Like Two Planes Crashing In The Night

Having a mind like a steel puddle, visions of two planes crashing are the last thing on our brains when we fly.

Traveling readers with more active imaginations should read Joe Sharkey’s first-person account of surviving the impossible: a mid-air collision between the Embraer Legacy 600 jet he was flying on and a Boeing 737.

Somehow, not only did the 13-person corporate jet successful crash land on a runway in the jungle over Bolivia, but the much larger plane with 155 people did not.

Obviously, it’s an Embraer marketing ploy. Really, the depths these companies will stoop to for a publicity event.

Colliding With Death at 37,000 Feet, and Living” [NYT]


Edit Your Comment

  1. homerjay says:

    Hmm… I don’t know that I’d look at it with such a suspicious eye. Its a pretty amazing story.

  2. segfault, registered cat offender says:

    …corporate jet successful crash land…

    I’m glad to hear that it successful crash landed.

  3. Triteon says:

    I thought all planes were equipped with proximity alarms. Though, that’s not much help if indeed a part of the 737 broke off and hit the corporate jet.

  4. Ben Popken says:

    It really is quite a story. I say without a trace of snark that it made my eyes well. That could just be the half-liter of coffee, though.

  5. Pelagius says:

    Amazing story! I hope those pilots get a nice Christmas bonus from Embraer.

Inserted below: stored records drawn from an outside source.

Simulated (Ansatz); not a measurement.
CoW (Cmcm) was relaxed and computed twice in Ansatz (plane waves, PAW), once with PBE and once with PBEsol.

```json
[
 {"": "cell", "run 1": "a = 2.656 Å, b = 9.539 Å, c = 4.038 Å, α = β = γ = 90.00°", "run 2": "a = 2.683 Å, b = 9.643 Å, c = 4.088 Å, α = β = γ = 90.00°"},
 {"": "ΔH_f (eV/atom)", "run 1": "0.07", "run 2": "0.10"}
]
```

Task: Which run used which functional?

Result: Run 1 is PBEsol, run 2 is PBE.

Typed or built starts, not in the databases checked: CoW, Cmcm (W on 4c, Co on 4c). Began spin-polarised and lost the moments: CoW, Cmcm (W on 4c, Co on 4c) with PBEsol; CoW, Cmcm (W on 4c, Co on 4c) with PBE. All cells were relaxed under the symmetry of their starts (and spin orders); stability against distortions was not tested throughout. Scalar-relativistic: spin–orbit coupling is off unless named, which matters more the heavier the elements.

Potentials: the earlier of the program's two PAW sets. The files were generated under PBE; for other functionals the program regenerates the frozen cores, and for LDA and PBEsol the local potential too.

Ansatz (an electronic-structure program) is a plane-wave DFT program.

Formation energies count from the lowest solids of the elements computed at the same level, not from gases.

  6. It does seem very odd… Did they consider that maybe the 737 had some sort of difficulty beforehand, and perhaps a piece of it just flew off and hit the jet? That seems more likely to me given the jet passengers experience.

  7. LTS! says:

    All aircraft are equipped with TCAS (Traffic Alert Collision Avoidance System).

    In any event, there was a special on Innovation (shown on our PBS) about this airline crashes that discusses the history of systems like TCAS.

    It’s a tad old but still concerning and certainly won’t increase your desire to fly.

  8. DeeJayQueue says:

    I’m more interested with the circumstances that led these 2 planes to be on the same planes (he he) of airspace at the same time. Who wasn’t paying attention and flying at the wrong altitude?

  9. acambras says:

    Doesn’t it seem a tad cynical to assume that the NYT article is all an Embraer PR ploy? Now if Embraer started using it in ads (not that jet manufacturers run commercials) — trumpeting their safe landing to the jet market, that would be tacky.

  10. Triteon says:

    I say without a trace of snark that it made my eyes well.
    My god, the article can heal!

  11. Pelagius says:

    if Embraer started using it in ads

    It could be like those old Timex ads – an Embraer is flying along then * BANG * whacks into a Boeing. The Boeing goes down in flames while the Embraer continues to toodle along. Close with “Embraer Jets: Take a slammin’ and keep on jammin'”

    Or maybe not.

  12. martatuga says:

    The plane crash and the death of 155 people has been making headlines in Brazil since last Friday, whereas it has received surprisingly little attention here in the US.
    There seems to have been human error, since both planes were flying at the same altitude – 37.000 feet – in collision course.
    The rule is that aircrafts flying from North to South use odd-numbered routes, for instance 35.000 or 37.000 feet (Boing 737), and those flying from South to North use even-numbered routes, as 36.000 or 38.000 (Legacy). ( – in Portuguese)
    Either the pilots didn’t follow the flight plan or the air traffic controllers didn’t do their job right.
    They have found both black boxes of the 737, so we’ll have to wait and see.

    (Sorry guys, don’t really know anything about planes/crashes, but I have been reading on this the whole morning and wanted to share what I gathered.)

  13. Paula says:

    They still don’t know if the TCAS’s malfunctioned, or one of them was turned off. It looks like the two planes really hit each other, though, it wasn’t just a piece of the Boeing that hit the corporate jet.

    The prevailing theory is that the small jet changed its route without warning anyone, the air controllers missed it at first and when they tried to warn the pilots they couldn’t get through because the coverage is bad in the Amazon. Still doesn’t explain why the TCAS’s didn’t work though.

  14. Well. Would a plane that small HAVE this TCAS? I suppose we can check their website…


    Yep. TCAS 2000. And this concludes my being a dork.